In another version of the legend, when Finn saw how big Benandonner was, he asked his wife to disguise him as a baby.
But in either case, when Benandonner was how big the baby was, he assumed that Fionn was gigantic indeed and fled home in terror. As he ran, Benandonner ripped the Causeway so that Fionn couldn’t follow him.
Another version of the legend has it that Oonagh pained a rock to look like a stake and gave it to Benandonner, while giving a normal stake to the baby (Finn). When Benandonner saw that the baby could eat it so easily, he ran away, ripping the Causeway.
Yet another legend has it that Finn spend much time trying to build a bridge to Scotland because he was challenged by another giant. One day, a boatman told him that his opponent was much bigger than he was and Finn told his wife that he needed to come up with a plan to dress him up as a baby. When the opponent came, Oonagh told him that Finn was out cutting wood and showed him the baby. Terrified at the thought of how big Finn could be, he ran to Scotland, throwing random rocks from the Causeway into the sea.
The amazing natural phenomenon was discovered in 1693 by Sir Richard Bulkeley. In 1697, draughtsman was sent to make drawings of the Natural Curiosity. At the time there was much debate whether the Causeway was created by men, nature or by giants.
In 1771, Demarest announced that the origin of the causeway was volcanic.
It is free to visit the Causeway. The Visitors Center is open year-round, from 9:30 a.m., expect on Christmas Day and New Year’s Day. But the Causeway itself can be accessed year round. From the Visitors Center, there’s a Causeway Coaster minibus which takes tourists to the stones.
Within the Visitors Center there’s a tea-room which offers hot drinks and light refreshments. It is open daily from March until the middle of November and only during weekends on the interim period.
Book a Giant’s Causeway Tour from Belfast.
There are many interesting walks along the Causeway and here is a short list of what you can do:
Giants Causeway Walk: you can approach the Causeway directly from the road (either on foot or by bus). Another option is the longer, 3 km route, which follows the cliff path to Shepherd’s Steps and goes by the Causeway.
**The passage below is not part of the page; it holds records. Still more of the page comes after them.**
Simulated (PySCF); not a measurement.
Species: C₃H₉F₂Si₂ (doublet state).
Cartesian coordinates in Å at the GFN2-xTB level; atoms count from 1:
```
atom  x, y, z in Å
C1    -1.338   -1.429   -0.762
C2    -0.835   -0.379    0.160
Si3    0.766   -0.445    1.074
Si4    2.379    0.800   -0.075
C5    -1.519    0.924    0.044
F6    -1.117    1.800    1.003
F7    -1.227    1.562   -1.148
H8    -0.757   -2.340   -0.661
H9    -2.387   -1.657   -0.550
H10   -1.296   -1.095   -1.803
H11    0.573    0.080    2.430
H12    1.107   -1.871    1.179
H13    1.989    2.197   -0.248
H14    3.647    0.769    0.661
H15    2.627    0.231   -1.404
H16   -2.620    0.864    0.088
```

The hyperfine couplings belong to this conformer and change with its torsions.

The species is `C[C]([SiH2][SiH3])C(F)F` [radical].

The organ to Reostan: this can be reached by the lower path either from the Shepherd’s Steps or from by Giant’s Causeway. It continues to the Port Reostan viewpoint. It is a 3.5 km walk.
Dunseverick Castle: this is a longer walk, along the top of the high cliffs. It’s a narrow path which turns slippery when wet. The scenery along the route is spectacular. From Dunseverick Castle, continue east and you’ll get to the Visitors Center.